The UAE had been mulling going for more open diplomatic ties with Israel for a while, but it was the discussions over how to stop annexation that created a framework where the UAE could be seen as getting something for the Palestinians in return for its normalisation with Israel.
The Netanyahu dynamics here are fascinating, or as Israeli writer Ari Shavit remarked to me: “Netanyahu is trying to get out of his own personal Watergate by going to China. He’s like Nixon in reverse.” What he meant was that Netanyahu had been doing everything he could to appease the right-wing forces in Israel — with shiny objects like annexation — so they would side with him in his corruption trial against Israel’s court system and attorney general.
By taking this deal, Netanyahu, as Nixon did with China, abandoned his natural ideological allies — the settlers who supported him because they thought he would deliver annexation — “and this will force Netanyahu to become more dependent on the center and center-right in Israel going forward,” said Shavit. “This deal may help save Israeli democracy by now depriving Bibi” of the full army of right-wing forces “he needed to destroy the Israeli Supreme Court.”

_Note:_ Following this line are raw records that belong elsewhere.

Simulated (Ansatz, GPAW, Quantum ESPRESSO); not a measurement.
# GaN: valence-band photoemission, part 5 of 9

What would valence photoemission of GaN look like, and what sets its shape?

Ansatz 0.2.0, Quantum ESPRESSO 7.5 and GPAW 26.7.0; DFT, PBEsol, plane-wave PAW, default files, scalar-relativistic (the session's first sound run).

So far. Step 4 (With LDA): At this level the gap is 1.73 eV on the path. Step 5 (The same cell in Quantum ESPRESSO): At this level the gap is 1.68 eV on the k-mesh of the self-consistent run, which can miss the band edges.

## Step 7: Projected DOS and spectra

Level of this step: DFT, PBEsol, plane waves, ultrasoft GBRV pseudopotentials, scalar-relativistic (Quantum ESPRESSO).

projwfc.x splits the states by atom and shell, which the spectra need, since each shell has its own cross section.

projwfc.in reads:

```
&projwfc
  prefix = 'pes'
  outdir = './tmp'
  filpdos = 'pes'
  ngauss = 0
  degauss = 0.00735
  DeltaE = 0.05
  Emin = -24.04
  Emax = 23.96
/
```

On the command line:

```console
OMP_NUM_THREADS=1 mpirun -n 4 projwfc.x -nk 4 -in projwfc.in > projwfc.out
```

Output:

The Palestinian Authority, led by Mahmoud Abbas, was also stripped of something by this deal, which may force him to the negotiating table. It stripped him of his biggest ace in the hole — the idea that the gulf Arabs would normalize with Israel only after the Israelis satisfied the demands of the Palestinian Authority with a state to its liking. (Free advice for Abbas: Come back to the table now and say you view the Trump plan as a “floor,” not a “ceiling” for Palestinian aspirations. You will find a lot of support from Trump, the Europeans and the Arabs for that position. You still have leverage. Israel still has to deal with you, because your people in the West Bank are not going to just disappear, no matter what happens with the UAE and Israel.) This deal will certainly encourage the other gulf sheikhdoms — Bahrain, Oman, Qatar, Kuwait and Saudi Arabia — all of which have had covert and overt business and intelligence dealings with Israel, to follow the Emirates’ lead. They will not want to let the UAE have a leg up in being able to marry its financial capital with Israel’s cybertechnology, agriculture technology and health care technology, with the potential to make both countries stronger and more prosperous.
Three other big winners here are: 1) King Abdullah of Jordan. He feared that Israeli annexation would energize efforts to turn Jordan into the Palestinian state. That threat is for the moment defused. 2) The American Jewish community. If Israel had annexed part of the West Bank, it would have divided every synagogue and Jewish community in America, between hard-line annexationists and liberal anti-annexationists. This was a looming disaster. Gone for now. And 3) Joe Biden. Biden, if he succeeds Trump, will not have to worry about the thorny issue of annexation, and he should have a much stronger pro-American alliance in the region to work with.
The big geopolitical losers are Iran and all of its proxies: Hezbollah, the Iraqi militias, Syrian President Bashar al-Assad, Hamas, Islamic Jihad, the Houthis in Yemen and Turkey. This is for a number of reasons. Up to now, the UAE has kept up a delicate balance between Iran and Israel, not looking to provoke Iran, and dealing with Israel covertly. But this deal is right in Iran’s face. The tacit message is: “We now have Israel on our side, so don’t mess with us.” The vast damage Israel inflicted on Iran through apparent cyberwarfare in recent months may have even given the UAE more breathing room to do this deal.
I have followed the Middle East for too long to ever write the sentence “the region will never be the same again.” The forces of sectarianism, tribalism, corruption and anti-pluralism run deep there. But there are other currents — young men and women who are just so tired of the old game, the old fights, the old wounds being stoked over and over again. You could see them demonstrating all over the streets of Beirut last week demanding good governance and a chance to realize their full potential.
The UAE and Israel and the US on Thursday showed — at least for one brief shining moment — that the past does not always have to bury the future, that the haters and dividers don’t always have to win. It was a breath of fresh air. May it one day soon turn into a howling wind of change that spreads across the whole region.